There is a perception that something seemed frustratingly preordained last week when the charges to be filed against South Dakota Attorney General Jason Ravnsborg in connection with a fatal car accident last September were announced.
Granted, part of this was due to state law, which spells out the criteria for what could and couldn’t be filed given the circumstances of the Sept. 12 incident in which a car driven by Ravnsborg struck and killed Joe Boever, a Highmore man who was walking along U.S. Highway 14 in Hyde County late that night. It was announced that the incident would result in three misdemeanor charges: using a mobile electronic device while driving, failing to drive in a traffic lane and moving from a lane unsafely, and careless driving. Technically, one could sift through those charges and conclude that the attorney general is being charged solely for how he operated his vehicle, not for causing a death.
“I am disappointed but I’m not surprised,” said Nick Nemec, Boever’s cousin, after the charges were revealed. “I knew this was going to happen because I have researched state law. … In short, if no one is looking and you aren’t drunk, you can run over a pedestrian in this state and escape with only minor charges.”
Nevertheless, what’s also frustrating is the fact that the investigation took five long months to reach this conclusion. In that time, little insight was offered and the public was kept mostly in the dark. Fairly or unfairly, it created a feeling of inevitability that the end result would produce the mildest of results and the faintest accountability.
We can’t speak to any details or circumstances that have not been revealed, but one general perception has been that, if this accident had not involved a high-profile public official (let alone the top law enforcement officer in the state), the inquiry would likely have reached its conclusion long ago. There simply didn’t appear to be a lot of moving parts in this tragic scenario, relatively speaking.
There were certainly numerous questions when the incident occurred, as well as a few inconsistencies that needed to be ironed out.
This long investigation has not made those questions go away.
The results are unsatisfying: three misdemeanor charges that could lead to a maximum of three months in jail and $1,500 in fines. Meanwhile, there remains the matter of a man’s death, an incident in which the satisfaction of justice has so far been denied.

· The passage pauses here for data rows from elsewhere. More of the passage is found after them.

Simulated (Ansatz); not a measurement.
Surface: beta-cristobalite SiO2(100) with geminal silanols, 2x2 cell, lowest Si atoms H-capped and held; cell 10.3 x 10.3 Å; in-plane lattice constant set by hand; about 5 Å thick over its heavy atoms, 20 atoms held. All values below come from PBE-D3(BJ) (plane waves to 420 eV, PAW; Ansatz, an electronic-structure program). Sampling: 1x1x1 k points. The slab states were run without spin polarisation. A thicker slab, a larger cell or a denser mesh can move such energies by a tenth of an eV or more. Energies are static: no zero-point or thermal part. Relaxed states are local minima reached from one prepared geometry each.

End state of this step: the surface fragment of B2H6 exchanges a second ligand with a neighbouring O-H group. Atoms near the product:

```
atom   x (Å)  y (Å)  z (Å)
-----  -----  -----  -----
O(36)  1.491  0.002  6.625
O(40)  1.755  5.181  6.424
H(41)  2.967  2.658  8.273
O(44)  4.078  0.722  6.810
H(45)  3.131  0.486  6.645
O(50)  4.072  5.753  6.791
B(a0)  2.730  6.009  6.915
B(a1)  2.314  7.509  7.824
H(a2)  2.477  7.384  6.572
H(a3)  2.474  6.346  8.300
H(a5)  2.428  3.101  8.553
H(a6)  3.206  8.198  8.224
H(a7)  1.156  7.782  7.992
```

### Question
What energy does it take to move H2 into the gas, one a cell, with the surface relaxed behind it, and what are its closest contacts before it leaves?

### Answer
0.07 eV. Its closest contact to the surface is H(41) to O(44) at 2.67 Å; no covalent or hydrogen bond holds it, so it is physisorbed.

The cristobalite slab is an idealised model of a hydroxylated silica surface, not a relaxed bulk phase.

This issue appears far from over. Besides the actual trial regarding the misdemeanor charges, it now appears that Boever’s widow will file a wrongful death lawsuit in civil court. Meanwhile, the Argus Leader reported Sunday that some state lawmakers may be mulling impeachment charges against Ravnsborg. And on Monday, The Associated Press reported that Rep. Tim Goodwin (R-Rapid City), a GOP whip, is calling on Ravnsborg to resign as attorney general. These scenarios will bear watching.
Until we get more answers, the closure that this incident demands will remain elusive for all concerned — especially the family and friends of the victim, as well as for the state.